Upon receiving the context save and restore request, the context control circuit **240** saves the second context **277** held in the context register **302**, into the context storage unit **230**. That is, the context control circuit **240** reads the second context **277** held in the context register **302**, and stores the read second context in the context storage unit **230**.

The context control circuit **240** then restores the second context corresponding to the context ID included in the input request, which is stored in the context storage unit **230**, into the context register **302**. That is, the context control circuit **240** reads the second context **232** corresponding to the context ID included in the input request from the context storage unit **230**, and stores the read second context in the context register **302**.

When the context switching is not necessary (Step S**303**: No) or after the context switching is performed (Step S**304**), the control unit **308** causes the selector **304** to select the input data outputted from the arbitration circuit **250**. As a result, the input data outputted from the arbitration circuit **250** is stored in the input register **301**. Note here that the storage of the input data into the input register **301** may be performed before or at the same time as Steps S**303** and S**304**.

The control unit **308** also causes the selector **306** to select the second context held in the context register **302**, and the selector **307** to select the input data held in the input register **301**. As a result, the input data held in the input register **301** and the second context **277** held in the context register **302** are inputted in the cryptographic operation core **303**.

The cryptographic operation core **303** performs a cryptographic operation on the input data held in the input register **301**, using the second context held in the context register **302** (Step S**305**). The control unit **308** further causes the selector **305** to select a second context outputted from the cryptographic operation core **303**. Hence a second context generated by the cryptographic operation is stored in the context register **302**.

Output data generated as a result of the cryptographic operation by the cryptographic operation core **303** is outputted to the arbitration circuit **250**. In addition, the control unit **308** outputs an output request to the arbitration circuit **260** (Step S**307**).

After completing the output of the output data to the arbitration circuit **250** (Step S**308**: Yes), the cryptographic operation circuit **273** ends the cryptographic operation process for the input request received in Step S**301**.

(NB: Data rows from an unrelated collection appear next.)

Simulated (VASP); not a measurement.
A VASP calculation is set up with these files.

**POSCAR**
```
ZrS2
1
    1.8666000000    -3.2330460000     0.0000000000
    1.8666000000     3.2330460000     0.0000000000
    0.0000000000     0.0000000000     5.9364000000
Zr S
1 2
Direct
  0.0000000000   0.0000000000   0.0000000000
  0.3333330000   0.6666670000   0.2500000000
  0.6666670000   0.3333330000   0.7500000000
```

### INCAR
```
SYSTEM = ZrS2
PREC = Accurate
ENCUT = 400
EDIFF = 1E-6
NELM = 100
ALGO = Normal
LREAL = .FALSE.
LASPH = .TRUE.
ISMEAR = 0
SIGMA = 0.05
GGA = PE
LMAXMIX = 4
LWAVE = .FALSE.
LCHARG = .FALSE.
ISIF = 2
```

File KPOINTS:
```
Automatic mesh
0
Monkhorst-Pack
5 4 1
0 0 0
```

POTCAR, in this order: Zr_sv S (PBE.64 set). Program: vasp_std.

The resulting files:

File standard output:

On the other hand, when the arbitration circuit **260** instructs to receive input data from the pseudo-cryptographic operation circuit **274** (Step S**302**: No), that is, when the received input request is an input request made to the pseudo-cryptographic operation circuit **274**, the control unit **308** causes the selector **306** to select the second context held in the context register **312**, and the selector **307** to select the input data held in the input register **311**. As a result, the input data held in the input register **311** and the second context **278** held in the context register **312** are inputted in the cryptographic operation core **303**.

The cryptographic operation core **303** performs a cryptographic operation on the input data held in the input register **311**, using the second context **278** held in the context register **312** (Step S**306**). The cryptographic operation core **303** outputs output data and a second context generated by the cryptographic operation, to the pseudo-cryptographic operation circuit **274**. The control unit **308** outputs an output request to the arbitration circuit **260** (Step S**307**).

After completing the output of the output data to the pseudo-cryptographic operation circuit **274** (Step S**308**: Yes), the cryptographic operation circuit **273** ends the cryptographic operation process for the input request received in Step S**301**.

According to the above operational procedure, the cryptographic operation circuit **273** can perform a cryptographic operation on the input data from the arbitration circuit **250** using the second context **277** or a cryptographic operation on the input data from the pseudo-cryptographic operation circuit **274** using the second context **278**, based on the instruction from the arbitration circuit **260**.

Moreover, the cryptographic operation circuit **273** can output the output data as a result of the cryptographic operation, to the arbitration circuit **250** or the pseudo-cryptographic operation circuit **274**.

Furthermore, the cryptographic operation circuit **273** can perform second context saving and restoring, when the second context corresponding to the input request is not held therein.

The detailed operational procedure of the pseudo-cryptographic operation circuit **274** in Steps S**105** and S**106** shown in FIG. 9 is described next.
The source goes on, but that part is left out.